Search code examples
postgresqlhadoopmapreducebigdataelastic-map-reduce

Producing ngram frequencies for a large dataset


I'd like to generate ngram frequencies for a large dataset. Wikipedia, or more specifically, Freebase's WEX is suitable for my purposes.

What's the best and most cost efficient way to do it in the next day or so?

My thoughts are:

  • PostgreSQL using regex to split sentences and words. I already have the WEX dump in PostgreSQL, and I already have regex to do the splitting (major accuracy isn't required here)
  • MapReduce with Hadoop
  • MapReduce with Amazon's Elastic MapReduce, which I know next to nothing about

My experience with Hadoop consists of calculating Pi on three EC2 instances very very inefficiently. I'm good with Java, and I understand the concept of Map + Reduce. PostgreSQL I fear will take a long, long time, as it's not easily parallelisable.

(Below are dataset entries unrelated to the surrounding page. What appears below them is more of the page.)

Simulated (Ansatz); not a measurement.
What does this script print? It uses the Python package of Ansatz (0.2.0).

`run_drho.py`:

Any other ways to do it? What's my best bet for getting it done in the next couple days?


Solution

  • Mapreduce will work just fine, and probably you could do most of the input-output shuffling by pig.

    See

    http://arxiv.org/abs/1207.4371

    for some algorithms.

    Of course, to make sure you get a running start, you don't actually need to be using mapreduce for this task; just split the input yourself, make the simplest fast program to calculate ngrams of a single input file and aggregate the ngram frequencies later.